Egypt Should Pay For The Water

Posted by addisethiopia / አዲስ ኢትዮጵያ on November 24, 2010

Without some kind of negotiated agreement on how to share the waters, the risk is growing that conflicts will occur and those conflicts will be violent.”

Talking about war

Ethiopian Prime Minister Meles Zenawi told Reuters on Tuesday that Egypt could not win a war with Ethiopia over the River Nile and that Cairo was supporting rebel groups in an attempt to destabilize Ethiopia.

Well, the most valuable commodity in the world today, and likely to remain so for much of this century, is not oil, not natural gas, not even some type of renewable energy. It’s water—clean, safe, fresh water.

When you want to spot emerging trends, always follow the money. Today, many of the world’s leading investors and most successful companies are making big bets on water. Do a little research, and it’s easy to see why. There simply isn’t enough freshwater to go around, and the situation is expected to get worse before it gets better.

According to current studies, the worldwide scarcity of usable water worldwide already has made water more valuable than oil.

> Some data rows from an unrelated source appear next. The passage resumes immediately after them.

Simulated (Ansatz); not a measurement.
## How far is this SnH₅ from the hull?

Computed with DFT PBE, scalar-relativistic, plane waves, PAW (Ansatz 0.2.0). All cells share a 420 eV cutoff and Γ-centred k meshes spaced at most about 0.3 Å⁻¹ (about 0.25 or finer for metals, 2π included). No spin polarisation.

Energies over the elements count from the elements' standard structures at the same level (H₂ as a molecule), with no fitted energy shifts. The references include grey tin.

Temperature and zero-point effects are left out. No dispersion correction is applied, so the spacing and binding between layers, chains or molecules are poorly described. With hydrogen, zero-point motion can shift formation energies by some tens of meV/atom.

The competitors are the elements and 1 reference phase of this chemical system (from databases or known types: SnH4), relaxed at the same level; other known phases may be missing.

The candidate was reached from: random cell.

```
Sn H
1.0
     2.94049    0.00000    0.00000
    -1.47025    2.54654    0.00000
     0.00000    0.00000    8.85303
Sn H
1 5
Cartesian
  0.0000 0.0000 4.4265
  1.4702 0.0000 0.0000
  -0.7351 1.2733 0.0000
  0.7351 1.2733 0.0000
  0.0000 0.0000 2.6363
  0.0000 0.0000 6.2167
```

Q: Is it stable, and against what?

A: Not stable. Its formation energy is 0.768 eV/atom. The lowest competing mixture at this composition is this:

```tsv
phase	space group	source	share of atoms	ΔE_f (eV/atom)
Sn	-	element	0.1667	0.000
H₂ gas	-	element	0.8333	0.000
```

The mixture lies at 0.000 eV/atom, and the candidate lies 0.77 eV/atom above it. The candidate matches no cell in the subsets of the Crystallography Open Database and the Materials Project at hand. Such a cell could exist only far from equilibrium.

In the Unites States, in a state where water has become an increasingly scarce commodity, a growing number of farmers are betting they can make more money selling their water supplies to thirsty cities and farms than by growing crops.

In the past, Ethiopia has never put anything in place to manage her immense water resources, not to mention regulated river systems.

Predictions of “water wars” are commonplace, and yet they hardly ever happen: It’s almost always cheaper to cut a deal and share the water. But the Nile basin contains 400 million inhabitants, and Egypt and Sudan, with only 120 million people, are using almost all of its water.

After he signed the Egyptian-Israeli peace treaty in 1979, Egyptian President Anwar Sadat said: “The only matter that could take Egypt to war again is water.”

Well, the world kept turning, and now a potential war over water is creeping onto Egypt’s agenda.

Egypt is the economic and cultural superpower of the Arab world: Its 78 million people account for almost a third of the world’s Arabic-speaking population. But 99 percent of it is open desert, and if it were not for the Nile river running through that desert, Egypt’s population would not be any bigger than Libya’s (5 million). So Cairo takes a dim view of anything that might diminish the flow of that river. For thousands of years Egypt has arrogantly defended its right to use the Nile’s waters as it pleases.

Now, amid warnings of conflict and crop failure, the balance of power is starting to change as other countries like Ethiopia make new claims on the water.

If nations become rich and influential by selling their natural resources like Oil and Gas, countries like Ethiopia should also begin charging those ungrateful Egypt and Sudan for using the waters of the river Nile. Ethiopia has authority and moral legitimacy to charge a higher fee for its rivers then oil and gas.

There’s no easy way out of this impasse. But one possible alternative option would be for Ethiopia to act as Egypt’s “water banker.”

Lake Nasser, the 340-mile-long reservoir behind the Aswan High Dam, holds a whopping 157 billion cubic meters of water. But an estimated 10 billion cubic meters–nine percent of the water that reaches Lake Nasser each year–never makes it to a faucet or an irrigation ditch; it evaporates into the cloudless desert skies of southern Egypt. That’s enough drinking water for 20 million Egyptians–a quarter of the population.

Evaporation isn’t much of a problem in equatorial Africa, where the White Nile begins, and there’s a lot of fertile land as well.

Egypt should invest some of its water there, rather than lose it to evaporation in the Sahara.